After 25 years coaching junior players, and several more studying the research that explains what I was seeing on court, I have arrived at a position that is simpler than I expected. The problem was never the rating. It was what we turned it into.
UTR, WTN, junior rankings exist for reasons that make sense and serve functions that are genuinely useful. A family that opts out of them entirely will find the practical costs real and unavoidable. The tools are woven into how junior tennis functions, and working outside them creates friction that has nothing to do with development and everything to do with how the infrastructure of the sport is arranged.
What concerns me is something more specific. A measurement tool, designed to describe competitive level, has been gradually promoted into something it was never built to be. It now answers questions about worth, belonging, and identity that it has no business answering. That promotion did not happen by anyone’s decision. It happened through thousands of small reactions, in car parks and on phone screens, accumulated across years of a junior tennis career. And it can be reversed, not by abandoning the tools, but by changing what we ask of them.
That is a practical project, and it starts in specific places. The most important of those places is the conversation after the match.
Research on parent-child communication in sport has identified the car journey home as one of the most influential contexts in a young athlete’s experience of competition. What is said in that car, and how it is framed, shapes how the child processes the match and what conclusions they draw about themselves as competitors. Process-focused conversations, covering what the player tried, what worked, and what felt different, build confidence and intrinsic motivation. Outcome-focused conversations, centred on the rating, the ranking, and what the loss means for the draw next week, build a relationship with competition organised around management rather than growth.

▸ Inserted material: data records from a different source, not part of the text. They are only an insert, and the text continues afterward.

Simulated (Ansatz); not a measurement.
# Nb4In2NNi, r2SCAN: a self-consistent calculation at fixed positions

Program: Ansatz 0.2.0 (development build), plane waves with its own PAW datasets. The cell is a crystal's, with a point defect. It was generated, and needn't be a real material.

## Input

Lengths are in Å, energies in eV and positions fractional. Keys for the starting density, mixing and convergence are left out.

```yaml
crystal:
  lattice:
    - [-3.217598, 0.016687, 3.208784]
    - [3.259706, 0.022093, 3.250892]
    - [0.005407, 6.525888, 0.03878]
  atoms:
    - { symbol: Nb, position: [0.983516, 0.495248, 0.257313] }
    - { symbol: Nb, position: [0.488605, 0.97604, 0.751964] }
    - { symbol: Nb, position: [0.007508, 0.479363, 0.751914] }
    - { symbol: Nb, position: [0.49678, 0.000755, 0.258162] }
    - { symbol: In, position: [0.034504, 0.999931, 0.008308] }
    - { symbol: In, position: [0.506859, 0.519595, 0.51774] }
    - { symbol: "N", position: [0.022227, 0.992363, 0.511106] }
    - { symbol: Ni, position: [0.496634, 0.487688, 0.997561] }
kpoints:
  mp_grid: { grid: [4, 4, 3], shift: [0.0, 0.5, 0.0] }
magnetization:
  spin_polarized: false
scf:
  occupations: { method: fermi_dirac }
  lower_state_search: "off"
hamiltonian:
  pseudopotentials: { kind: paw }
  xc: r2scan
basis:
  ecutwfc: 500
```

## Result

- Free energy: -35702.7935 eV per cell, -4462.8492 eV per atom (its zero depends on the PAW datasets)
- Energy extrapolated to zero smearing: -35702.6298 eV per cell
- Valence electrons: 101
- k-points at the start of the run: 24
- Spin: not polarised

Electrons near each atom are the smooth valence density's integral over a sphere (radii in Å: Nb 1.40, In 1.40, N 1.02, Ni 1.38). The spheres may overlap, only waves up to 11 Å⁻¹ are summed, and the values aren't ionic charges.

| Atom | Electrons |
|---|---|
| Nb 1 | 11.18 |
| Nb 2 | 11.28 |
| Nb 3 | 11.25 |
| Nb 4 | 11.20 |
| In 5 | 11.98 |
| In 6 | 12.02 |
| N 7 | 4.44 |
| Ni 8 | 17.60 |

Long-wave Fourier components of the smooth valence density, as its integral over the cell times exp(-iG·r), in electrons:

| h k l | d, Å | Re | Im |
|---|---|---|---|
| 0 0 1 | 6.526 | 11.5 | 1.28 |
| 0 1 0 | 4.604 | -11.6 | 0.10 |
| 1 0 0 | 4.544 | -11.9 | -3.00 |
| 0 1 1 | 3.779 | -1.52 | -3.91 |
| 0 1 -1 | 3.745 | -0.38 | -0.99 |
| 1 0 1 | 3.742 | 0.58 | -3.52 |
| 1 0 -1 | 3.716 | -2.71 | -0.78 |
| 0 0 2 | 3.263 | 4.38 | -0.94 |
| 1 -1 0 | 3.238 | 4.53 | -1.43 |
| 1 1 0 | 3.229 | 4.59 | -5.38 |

This is not a call for silence about results. A child who lost a difficult match knows they lost, and pretending otherwise is neither useful nor respectful. What it requires is a deliberate choice about what the conversation actually centres on. Not the number, but the match. What the player tried. What they learned. What they would do differently and what they would keep exactly the same. That conversation, held consistently over months and years, builds something that accumulates in a player in ways that are not visible match to match but become unmistakable over time. A player who understands their own game, who has a language for their competitive experience, and whose sense of progress is anchored in something within their control rather than something partly determined by who else happened to enter that weekend.
The same logic extends to the sideline. Research examining youth athletes’ perceptions of their parents’ behaviour at competitions found that parental positive behaviour directly predicts prosocial behaviour in the young athlete on court, and that negative parental behaviour predicts antisocial behaviour. A parent watching from the fence is not a neutral presence. They are communicating through expression, posture, and reaction in ways a child reads throughout the match, whether or not a single word is spoken.
Studies on what young athletes actually want from parents during competition are consistent across age groups and sports. They want encouragement. They want the person watching to believe in them regardless of the scoreboard. They do not want technical instruction from the stands, and they do not want to look up during a difficult moment and find visible anxiety about outcomes. They want the uncomplicated experience of being supported, which is both simpler and harder than most parents find in practice. At a tournament, a parent’s job is to be present and composed, to cheer effort, and to be the face a child looks for in the crowd and finds steadiness in. The analysis, the strategy, and the implications of the result all belong somewhere other than the match itself.
Tournament entry decisions are where the reframe matters most. A systematic review covering nearly ten thousand young athletes found that autonomy-supportive parenting, moderate involvement, and a task-oriented rather than outcome-oriented approach consistently produced the best developmental outcomes across the studies examined. That finding points toward something concrete. Making entry decisions around what a tournament gives a player, rather than what it does to their rating, is not an idealistic position. It is what the evidence supports.
A draw that looks dangerous by rating logic may be exactly what a developing player needs, and a draw that looks manageable may offer nothing new. The question worth asking before each entry is not what this does to the number, but what this competition builds. Does it offer opponents who will push the player in ways that matter. Does it create the kind of experience they will carry forward. Does it give them something to take away, whatever the scoreline ends up saying.
For families navigating college recruitment, the reframe feels most difficult because the stakes feel most concrete. The rating matters here in a real way and it would be dishonest to suggest otherwise. But a college coach is looking for something that a carefully curated rating cannot demonstrate. They are asking whether this player has the disposition to handle what comes next, and a match record that shows a player entered hard draws and saw them through, win or lose, tells a sophisticated evaluator something that a number alone never can. What demonstrates that disposition is not the rating. It is everything that sits underneath it.
The parents who make the decisions this post is asking them to reconsider are not failing their children. They are responding rationally to a system that has been designed, whether intentionally or not, to make those decisions feel correct. The tools reward caution. The ranking structure incentivises volume. The social environment of junior tennis normalises the behaviour so thoroughly that questioning it can feel like the eccentric position. But rational responses to a flawed system are still responses to a flawed system, and the players who develop most fully, who arrive at the later stages of their junior careers with complete games and the capacity to compete in genuinely difficult situations, are almost never the ones whose ratings were most carefully tended. They are the ones who were put in hard matches and given the space to find their way through them, who had someone in their corner measuring progress by a different standard entirely. That is still available to any junior player, and the decision about whether to make it available belongs to the adults around them.